If g is differentiable at x, and f is differentiable at g(x), the derivative of the composition f(g(x)) is f′(g)×g′. This is known as the chain rule for differentiation.
If g(x+h) equals g(x) for arbitrarily small values of h, then g′ has to be 0. Let's assume g′ is nonzero first.
Start with the difference quotient f(g(x+h))-f(g(x)) over h, and multiply top and bottom by g(x+h)-g(x). Pull g′(x) out of the picture, leaving f(g(x+h))-f(g(x)) over g(x+h)-g(x). Now g is continuous at x, so as h approaches 0, g(x+h) approaches g(x). Our fraction approaches f′(g(x)), and the derivative becomes f′(g)×g′.
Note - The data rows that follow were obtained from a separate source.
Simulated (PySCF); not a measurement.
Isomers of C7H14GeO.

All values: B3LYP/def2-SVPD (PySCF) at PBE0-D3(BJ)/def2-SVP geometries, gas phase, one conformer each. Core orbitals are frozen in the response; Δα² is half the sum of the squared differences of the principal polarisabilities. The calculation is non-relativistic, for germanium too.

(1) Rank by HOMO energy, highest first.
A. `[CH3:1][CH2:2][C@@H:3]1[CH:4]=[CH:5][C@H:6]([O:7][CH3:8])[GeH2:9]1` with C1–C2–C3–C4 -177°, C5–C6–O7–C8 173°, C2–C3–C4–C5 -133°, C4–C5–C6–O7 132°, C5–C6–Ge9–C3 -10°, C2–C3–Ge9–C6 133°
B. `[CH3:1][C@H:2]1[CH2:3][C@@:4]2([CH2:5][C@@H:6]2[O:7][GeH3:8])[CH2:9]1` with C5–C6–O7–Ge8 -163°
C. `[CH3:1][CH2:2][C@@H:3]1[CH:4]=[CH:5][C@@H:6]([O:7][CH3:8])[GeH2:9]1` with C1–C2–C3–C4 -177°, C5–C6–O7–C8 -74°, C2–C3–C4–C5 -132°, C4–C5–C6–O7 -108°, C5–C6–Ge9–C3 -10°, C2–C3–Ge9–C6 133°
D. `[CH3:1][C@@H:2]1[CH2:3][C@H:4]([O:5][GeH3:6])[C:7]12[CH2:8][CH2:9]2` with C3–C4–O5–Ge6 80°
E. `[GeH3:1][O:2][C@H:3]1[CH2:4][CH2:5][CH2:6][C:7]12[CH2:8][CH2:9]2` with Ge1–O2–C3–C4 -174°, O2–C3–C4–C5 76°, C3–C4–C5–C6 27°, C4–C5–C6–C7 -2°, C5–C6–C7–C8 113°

Next assume g′(x) = 0. Choose a neighborhood about x, so that the difference quotient leading to f′(x) is bounded below b. In other words, the difference f(x+t)-f(x) never exceeds b×t. Now the input to f is g, which is also differentiable at x. Select h so that g(x+h)-g(x) over h doesn't exceed ε. In other words, g(x+h)-g(x) doesn't exceed h×ε. Now the difference f(g(x+h))-f(g(x)) doesn't exceed b×h×ε. Divide by h, and the limit is bounded by b times ε, for arbitrary ε. Thus the derivative is 0, just as g′ is 0, and that completes the proof.
This theorem is known as the chain rule, in its simplest form. Generalized versions of the chain rule are presented in multivariable calculus.